Over the past couple of years, I’ve just gotten a lot of attention in the media and a lot of it has been focused on me and other white athletes and I just want to use my platform to sort of share the light and ... expand the horizons on who gets the attention, who gets the social media followings.

Not so surprisingly, one of the unintended consequences of Bueckers’ speech has been more attention on her and her white allyship, instead of, as she intended, more attention on Black women. This cycle — where white athletes who cede space to Black athletes receive credit and coverage for their choice — is further evidence of how firmly centered white athletes are in sports media.

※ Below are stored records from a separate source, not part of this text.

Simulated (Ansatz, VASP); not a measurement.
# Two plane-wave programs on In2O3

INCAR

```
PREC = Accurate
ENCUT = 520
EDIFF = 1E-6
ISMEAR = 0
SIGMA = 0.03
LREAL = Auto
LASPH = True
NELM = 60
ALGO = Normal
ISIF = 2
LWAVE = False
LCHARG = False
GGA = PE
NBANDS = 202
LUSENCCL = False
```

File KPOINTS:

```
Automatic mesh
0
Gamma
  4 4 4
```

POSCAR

With the implementation of the NCAA’s new NIL policy, this attention economy is even more precious for college athletes. Quite possibly, Bueckers’ speech inspired a number of companies to consider investing in her. If these companies were actually listening to her words — not simply captivated by the poised young white woman speaking the words — they would be contacting Black athletes about endorsement opportunities. They could start with the Black women who are Bueckers’ teammates at UConn: Olivia Nelson-Ododa, Christyn Williams, Evina Westbrook, Aubrey Griffin, Aaliyah Edwards, Mir McLean, Piath Gabriel, Azzi Fudd and Amari DeBerry.

Then there are the Black women who are members of the national champion Stanford Cardinal: Anna Wilson, Haley Jones, Fran Belibi and Agnes Emma-Nnopu. Two other teams expected to contend for the 2022 national title — South Carolina and Maryland — have a number of talented Black women ballers. There’s the rising junior trio of Aliyah Boston, Brea Beal and Zia Cooke, among others, for Gamecocks. The Terrapins are headlined by the likes of Ashley Owusu, Diamond Miller and Angel Reese. Elsewhere around the nation, there’s Rhyne Howard at Kentucky, NaLyssa Smith at Baylor and Naz Hillmon at Michigan.

These names are just the tip of iceberg. The sport of women’s college basketball is full of awesome, engaging, electrifying and elegant young Black women who deserve the spotlight, and any monetary opportunities that come with it.

Paige gets “it.” Will the media and sponsors also get “it”?